With authoritarian sentiment on the rise again around the world, the conceptual protest work created by South American artists who lived under dictatorships between the 1960s and the 1980s has gained fresh relevance—and it can be found at this year’s Art Basel in Miami Beach.
The Chilean artist Alfredo Jaar, who is showing at the fair with Galerie Lelong and Goodman Gallery, was 17 when General Augusto Pinochet took control of Chile in a military coup in 1973, introducing censorship and a climate of fear that “radically changed” the artist’s life. Today, Jaar says he feels a sense of déja vu. “There is a new fascism arising in Europe, Africa, Asia, the Middle East, Latin America and, of course, the US. People are no longer hiding their fascist tendencies and neo-Nazi groups are springing up. I never thought that, 40 years after Pinochet, the world would be encountering a terrifyingly similar phase,” he says.
Galerie Lelong has devoted a section of its stand to early works by Jaar, including Self Portrait (1977), a series of nine photographs that shows the artist “acting out a different moment of anguish, fear and sadness that represents life under a dictatorship”, he says. “In the last one, I am laughing—a sign of hope.”

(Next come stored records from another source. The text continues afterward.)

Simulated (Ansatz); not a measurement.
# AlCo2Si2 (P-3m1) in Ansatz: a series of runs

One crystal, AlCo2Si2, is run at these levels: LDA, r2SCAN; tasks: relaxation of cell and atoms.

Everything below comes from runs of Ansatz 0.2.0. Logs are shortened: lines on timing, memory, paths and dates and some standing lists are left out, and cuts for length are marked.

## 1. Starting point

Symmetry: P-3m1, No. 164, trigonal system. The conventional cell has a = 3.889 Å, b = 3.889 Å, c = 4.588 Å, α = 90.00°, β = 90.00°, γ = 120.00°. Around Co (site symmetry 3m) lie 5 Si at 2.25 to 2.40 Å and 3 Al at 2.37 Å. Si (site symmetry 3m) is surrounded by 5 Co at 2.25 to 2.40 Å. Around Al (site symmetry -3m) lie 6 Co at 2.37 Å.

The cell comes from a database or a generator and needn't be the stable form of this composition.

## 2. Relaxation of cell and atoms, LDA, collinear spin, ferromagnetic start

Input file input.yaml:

Jaar considers the sociological project Studies on Happiness (1979-81) to be his most important work from Chile. He asked people the apparently innocent question “are you happy?” Their reactions resulted in a series of billboards that Jaar installed around Santiago. The work pushed “the limit of how far we could go [in criticising the regime],” he says. “We had to learn to speak between the lines; if you were too obvious, you would be disappeared. More conceptual works were not understood by the authorities.” Prices range from $36,000 to $75,000 for the editioned works.
Jaar also collects works from the 1960s and 1970s by artists “who were engaged in resistance against oppressive regimes”, including the Argentinian conceptual artist and activist Edgardo Antonio Vigo (1928-97), who is the subject of a solo presentation on Richard Saltoun’s stand in the Survey section. Vigo lived through Argentina’s Dirty War (1974-83), during which right-wing death squads hunted down left-wing guerrilla fighters. His ephemeral work criticised the military dictatorship and US foreign policy, and some of his pieces referred to the fact that his son became one of “the disappeared” who were secretly killed by the Argentinian government in 1976.
Although Vigo never left the provincial city of La Plata, he was an early adopter of mail art, so his influence became widespread; he posted works to sympathisers in the US and Europe, a method often used by artists living under dictatorships in the pre-internet era to get their art and message out of the country.
Parallels can be drawn with today’s use of social media by artists in areas of oppression and conflict, such as the Middle East. “This is art made for a strategic, not commercial, purpose,” Saltoun says. “Vigo is a humble artist who made a significant social difference.” Prices range from a few hundred dollars to $20,000.
The Brazilian artist Cildo Meireles (born 1948) also prized communicating resistance above commercial gain. In his Coca-Cola and Cédula (Banknote) Projects, Meireles stamped bottles or money with subversive messages about oppression in Brazil before returning them to circulation. At the fair, Galeria Luisa Strina is showing a selection of works by Meireles, including several banknotes, priced between $5,000 and $6,000.